Queen to judge in design row

July 26, 2002

A rising star of haute couture will ask the Queen to adjudicate on claims that his career has been damaged by unfair treatment at the hands of a top design college, writes Phil Baty.

Jan Bertelsen, whose one-off dresses have sold for as much as £17,000 and have featured in Hello! magazine, was banned from last year's Ravensbourne College graduate fashion week show. He also received only a third-class degree despite plaudits from top international fashion houses.

He will ask the Privy Council, acting on behalf of the Queen as Ravensbourne's visitor, to examine his allegations that he was treated unfairly and then victimised for complaining.

The THES reported a year ago that Mr Bertelsen attempted to hijack the fashion-week show in East London to highlight his concerns about his exclusion by staging his own impromptu show, complete with models. He was ejected by security guards.

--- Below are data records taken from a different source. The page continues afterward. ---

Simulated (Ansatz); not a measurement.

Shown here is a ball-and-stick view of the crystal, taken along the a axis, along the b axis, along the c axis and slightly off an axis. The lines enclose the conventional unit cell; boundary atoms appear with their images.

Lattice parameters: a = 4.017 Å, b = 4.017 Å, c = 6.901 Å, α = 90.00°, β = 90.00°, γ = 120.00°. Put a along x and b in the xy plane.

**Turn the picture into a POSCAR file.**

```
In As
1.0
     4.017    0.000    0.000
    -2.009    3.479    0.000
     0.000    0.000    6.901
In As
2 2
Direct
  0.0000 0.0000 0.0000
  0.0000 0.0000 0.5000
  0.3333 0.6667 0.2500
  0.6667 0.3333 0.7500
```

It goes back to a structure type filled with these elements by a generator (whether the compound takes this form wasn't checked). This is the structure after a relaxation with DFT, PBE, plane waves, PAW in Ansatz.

Mr Bertelsen, who last month launched a range of men's underwear at a show in London's St Katherine's Dock, was also threatened with legal action by the college's lawyers for circulating leaflets at the time alleging unfair treatment. Shortly after the debacle, he was awarded a third-class honours degree.

In his petition to the Queen, Mr Bertelsen is claiming compensation for the £10,000 that he says he spent preparing pieces for the fashion week show. He is asking for his degree result to be re-assessed.

The college says it rejected him for the show because he failed to meet the entry criteria. He says he was in Denmark over the Easter break at the time students were told about them.

Mr Bertelsen says that when he tried to complain about being excluded from the show, he was denied access to the university's complaints procedures.

The university says he failed to access properly the university's procedures because he had already engaged a lawyer. Mr Bertelsen says there was nothing in the rules to prevent him using a lawyer.

Although there is no legal route to challenge the college's assessment decisions, which were verified by an external examiner, Mr Bertelsen claims it was unfair that three members of staff to whom he had complained had a significant role in assessing his work.

The university said he deserved third-class honours, but Mr Bertelsen has had positive assessments for the same work from prominent fashion houses.

A designer for Philip Hockley in London said the pieces she was shown were "executed professionally" with impressive "workmanship and materials".

Mr Bertelsen said: "Not being able to show at fashion week is a great setback to a new career, and the college's reaction to my concerns has made me more determined to pursue the matter."

The college said: "This matter has been fully investigated both through Ravensbourne's appeal procedures and through the University of Sussex's own procedures. Both have concluded that there is no case to answer and that both the final degree assessment and the subsequent investigation were carried out properly."